Column Store Index, which improves performance of data warehouse queries several folds, was first introduced in SQL Server 2012. Unlike regular indexes or heaps, which store data in B-Tree structure (in row-wise fashion), the column store index stores data in columnar fashion and uses compression aggressively to reduce the disk I/O needed to serve the query request. Apart from the benefits it provides, it has several limitations in SQL Server 2012. SQL Server 2014 enhances the columnstore index and overcomes several of the earlier limitations. In this article, I am going to talk about the new enhanced columnstore index feature in SQL Server 2014.
What’s Improved in SQL Server 2014 with Respect to Columnstore Index of SQL Server 2012
Columnstore index has been designed to substantially accelerate common data warehouse queries, which require scanning, aggregation and filtering of large amounts of data or joining multiple tables like a star schema (primarily performs bulk loads and read-only queries). Although it has several limitation in SQL Server 2012, SQL Server 2014 overcomes them:
- We can create only one non-clustered column store index on a table although we can include all the columns of the table in the single index.
- SQL Server 2014 enhances it to add support for creating Clustered Columnstore Index.
- When we create a column store index and it makes the table read only,
- With SQL Server 2014, you can create a columnstore index without having much impact on write-ability on the table. This means you can issue some INSERT, UPDATE, DELETE statements with a table with clustered columnstore index. No more tedious workaround is required for writing data to a table with columnstore index in this release like the previous release.
For columnstore index, ALTER INDEX … REBUILD has a new COLUMNSTORE_ARCHIVE data compression option that further compresses the specified partitions of a columnstore index, resulting in even less disk space being used. You can use this option for archival, or for other situations that require a smaller data storage size and can afford more time for storage and retrieval.

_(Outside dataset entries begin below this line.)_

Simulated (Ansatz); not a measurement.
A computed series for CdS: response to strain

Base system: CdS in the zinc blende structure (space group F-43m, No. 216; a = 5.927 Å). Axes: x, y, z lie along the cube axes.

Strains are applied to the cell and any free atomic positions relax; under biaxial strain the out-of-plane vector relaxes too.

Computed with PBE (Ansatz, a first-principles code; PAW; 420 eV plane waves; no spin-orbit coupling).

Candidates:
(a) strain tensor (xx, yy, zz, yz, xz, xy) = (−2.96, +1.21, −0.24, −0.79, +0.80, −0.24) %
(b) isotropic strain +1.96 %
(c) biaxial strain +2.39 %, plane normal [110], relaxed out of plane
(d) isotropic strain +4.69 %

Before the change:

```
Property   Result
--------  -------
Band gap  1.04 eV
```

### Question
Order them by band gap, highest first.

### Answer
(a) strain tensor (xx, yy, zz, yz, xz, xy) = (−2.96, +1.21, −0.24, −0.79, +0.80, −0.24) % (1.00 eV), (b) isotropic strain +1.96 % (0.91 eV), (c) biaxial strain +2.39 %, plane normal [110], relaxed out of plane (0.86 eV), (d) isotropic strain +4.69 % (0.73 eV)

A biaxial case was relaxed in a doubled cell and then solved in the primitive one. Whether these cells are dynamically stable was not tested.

Getting Started with Column Store Index in SQL Server 2014
Here is the basic syntax for creating clustered columnstore index as well as for creating non-clustered columnstore index. For exhaustive detail and explanation, click here.
--Create a clustered columnstore index. CREATE CLUSTERED COLUMNSTORE INDEX index_name ON table_name WITH ( DROP_EXISTING OR MAX_DOP) ON partition_scheme_name | filegroup_name | default --Create a non-clustered columnstore index. CREATE NONCLUSTERED COLUMNSTORE INDEX index_name ON table_name COLUMN columns_name WITH ( DROP_EXISTING OR MAX_DOP) ON partition_scheme_name | filegroup_name | default
Normally, when we create a clustered index on a row store we need to specify columns going to be part of the clustered index whereas clustered columnstore index includes all columns in the table itself and is the method for storing the entire table. This is the reason, if you notice in the above syntax, it does not specify columns with clustered columnstore index.
Points to Remember
- In SQL Server 2014, you can still create a non-clustered columnstore index as you can in SQL Server 2012 though the non-clustered columnstore index is used for read-only queries, and is not updateable. Only clustered columnstore index is updateable.
- You can create clustered columnstore index in the Enterprise, Developer, and Evaluation editions and once created a table cannot have any type of non-clustered index, unique constraints, primary key constraints, or foreign key constraints.
- If your table has a non-clustered columnstore index you can create unique constraints, primary key constraints, or foreign key constraints, though the constraints cannot be included in the non-clustered columnstore index.
- To change definition of non-clustered columnstore index, you must drop and re-create the non-clustered columnstore index instead; you cannot use ALTER INDEX statement. Though you can use ALTER INDEX to disable and rebuild a columnstore index.
- When creating non-clustered columnstore index you cannot include sparse columns and cannot use INCLUDE or ASC or DESC clause.
- When you create clustered columnstore index, the index itself contains the data whereas in the case of non-clustered columnstore index, additional storage is required to store a copy of the columns in the non-clustered columnstore index.
- Clustered columnstore index cannot be combined with any other indexes (it’s the only index) whereas in the case of non-clustered columnstore index you can create other indexes on the table as well.
In this article, I talked about the basics of clustered columnstore index, its benefits, comparison with non-clustered columnstore index and how to get started with creating it. In my next article, I am going to talk in more detail about different concepts, key terms, and internal workings of columnstore index and provide you with some examples and some performance tests.